MLFs – an underappreciated risk to renewables projects

Marginal loss factors (MLF) are an often overlooked element of the regulation of the National Electricity Market (NEM). The Australian Energy Market Operator (AEMO) has just released its draft MLFs for 2019-20. These results provide a sharp reminder of the risks posed by MLFs to generation projects.


What is a MLF? A MLF is a measure of the marginal transmission losses for a generator (or load) on the NEM. It reflects the physics inherent in our electricity network – that energy suffers losses due to resistance, relative to the distance travelled between the generator and end user (and the capacity of that part of the transmission network). MLFs are a multiplier that decreases (or increases) the revenue for generators to account for transmission losses between the generator and the regional reference node (the notional load centre point of each State). Formulaically, from a revenue perspective, the impact of MLFs can be seen as follows:


Revenue = MLF x RRP x Output

Where:

MLF = marginal loss factor

RRP = regional reference price

Output = output in MWh measured at the plant gate (ie before transmission losses).


MLFs scale up (or down) generation at the farm gate. Historically, they have typically been between 0.95 and 1.05. That is, a generator with a MLF of 0.98 would get 98% of the state pool price per MWh for each MWh generated.


AEMO calculates MLFs for each generator on a financial year basis. MLFs are estimated based on the pattern of generation and demand for the last year. This accounts for when a generator generates as well as its location relative to demand. Generators that are distant from load centres (at the time they generate) and/or transmit over weak or congested parts of the transmission network will have poor MLFs (ie an MLF less than one). By contrast, generators that are close to large demand centres (that are using power at the time they generate) will have good MLFs (ie MLFs greater than one).


Exactly the same process is applied to load centres, and electricity users have their demand for electricity scaled up or down by the MLF for their local substation. This provides a fair basis by which transmission costs are allocated between generators and users of electricity.


While this is fair, there are some dynamics of MLFs that are particularly important to renewable generators that mightn’t feel particularly fair at the moment. In particular, MLFs can change rapidly as new generation is built in a particular location. Let’s consider an example of a new solar farm being built in the west of NSW (although this dynamic is broadly applicable elsewhere). This generator will initially have a very attractive MLF – often above 1 – as it is effectively supplying the local demand (and therefore saving the transmission costs of power that would otherwise be transmitted from large baseload generators – which are mainly on the east coast).


However, as more generators are built in the same area, that part of the network will move to be a net exporter of power (as generation exceeds local usage) and, hence, generation effectively then needs to be transmitted to large load centres to the east (eg Sydney). This is a long transmission distance involving high losses (as transmission losses are largely a function of distance (and voltage)) and, hence, the MLF will fall sharply.


This MLF applies to all generators in the area, so the first generator is “penalised” by a fall in MLF that affects all generators in the region. That is, the first mover is penalised by the crowding caused by late arrivals.

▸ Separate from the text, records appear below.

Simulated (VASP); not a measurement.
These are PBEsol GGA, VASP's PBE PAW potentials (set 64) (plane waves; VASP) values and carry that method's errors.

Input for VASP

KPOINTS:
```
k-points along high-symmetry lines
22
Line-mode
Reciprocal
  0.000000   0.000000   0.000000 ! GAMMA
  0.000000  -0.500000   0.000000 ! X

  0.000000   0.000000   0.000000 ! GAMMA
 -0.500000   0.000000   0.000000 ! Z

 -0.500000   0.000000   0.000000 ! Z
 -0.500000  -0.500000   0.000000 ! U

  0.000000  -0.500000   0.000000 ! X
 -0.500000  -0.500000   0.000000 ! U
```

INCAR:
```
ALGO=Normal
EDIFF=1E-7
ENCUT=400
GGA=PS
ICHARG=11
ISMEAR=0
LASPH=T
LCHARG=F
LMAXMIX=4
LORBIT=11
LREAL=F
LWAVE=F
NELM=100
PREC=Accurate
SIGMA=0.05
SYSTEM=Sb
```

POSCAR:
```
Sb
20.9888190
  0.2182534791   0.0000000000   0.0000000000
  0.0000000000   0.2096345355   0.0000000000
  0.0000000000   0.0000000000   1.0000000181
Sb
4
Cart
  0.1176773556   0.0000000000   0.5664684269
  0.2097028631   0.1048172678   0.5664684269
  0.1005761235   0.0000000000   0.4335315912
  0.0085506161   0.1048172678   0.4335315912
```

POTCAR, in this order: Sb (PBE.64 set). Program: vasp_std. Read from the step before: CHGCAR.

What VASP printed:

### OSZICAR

An example of this is the Broken Hill Solar Farm. It has seen its MLF go from well above 1 in 2016-17 and 2017-18, before falling to 0.98 in 2018-19 and an estimated 0.73 for 2019-20. These are incredible swings – a 40% decline from peak to the current estimate. This means at a constant pool price – output from Broken Hill Solar farm has fallen in value by more than 40% (and 25% over the past year).


The decline in MLFs has been driven by the surge in new generation in the same part of the network. The largest driver of MLF falls for Broken Hill Solar Farm is probably the Silverton Wind Farm (MLF 0.7990) which has also been developed by AGL/PARF (so a significant portion of the MLF is probably self-inflicted and, presumably was factored into their investment case).


Importantly, in most cases, even a fully contracted project is hit by the impact of MLF changes (there are some legacy PPAs where the MLF impact is borne by the offtaker). Most power purchasing agreements are drafted as contracts for difference, where the offtake counterparty pays the difference between a fixed price and the regional reference price (or pool price) and the project is assumed to earn the regional reference price in the spot market for its own generation. For these contracts, MLF risk sits with the project, that is a lower MLF will feed directly through into lower revenue.


The MLF changes in the latest draft decisions from AEMO are particularly violent. The table below summarises the key results – from the perspective of renewable generators.


In summary:

  • Solar has experienced larger falls in MLF than wind;

  • Victoria and NSW have had the largest declines on a State basis. In part, this reflects the relatively modest new build activity in SA compared to other States.

  • The largest moves in MLFs seem to be focused in particular areas within some states – most notably the far West of NSW and the North West of Victoria.

The next table shows the five largest declines in MLFs for wind and solar projects (irrespective of location).


The scale of the largest changes, if confirmed with the final MLFs for 2019-20 are released, will have very substantial impacts on project revenues. Typical fully contracted projects have debt sized based on target debt service coverage ratios (DSCRs) of 1.25-1.35x and debt covenants at 1.1-1.15x. This usually provides a 15-20% buffer between expected revenues and debt covenants. Clearly some of these changes are big enough to potentially to tip projects into default/lockup.


While many investors will be shocked by the draft MLFs – they shouldn’t be shocked by the direction. After they have had some time to digest the direct impacts – the next question inevitably will be – what about next year? Can MLFs fall even further? In this regard, it is worth heading AEMO’s words in the report covering the 2019-20 outcomes.

“As more generation is connected to electrically weak areas of the network that are remote from the regional reference node, then the MLFs in these areas will continue to decline.”


The key driver of the MLF falls is expansion in new capacity – particularly in locations a long way from large load centres. While AEMO have accounted for projects currently under construction and expected to be in operation in 2019-20 in their calculations, there are further projects in the pipeline. These would see MLFs fall further.


However, beyond what is currently under construction, for projects in the development phase, the fall in MLFs will be sufficient to see projects cancelled. An example of this, although there may be other issues at play as well, is Windlab’s decision to defer development of its “Big Kennedy” project in Queensland.


Variation in MLFs are a substantial source of uncertainty for new projects. While most projects obtain MLF forecasts prior to construction – the usefulness of these forecasts is pretty low. This raises the question of whether there is a better way? Once policy idea out there is a for renewable energy zones, where strong transmission networks are constructed to areas with attractive wind/solar resources, and where generators who connect to that part of the network would be guaranteed a MLF floor. This would remove a key risk for generators – which is a positive – but it is important to remember the other side of this for consumers. Putting a floor on MLFs would inevitably shift the burden of transmission losses onto power users.


All of this highlights the key role that MLFs play in allocating transmission losses – which can be substantial – amongst electricity users. If nothing else, the size of changes in the 2019-20 has ensured that they will be on market participants’ radars going forward.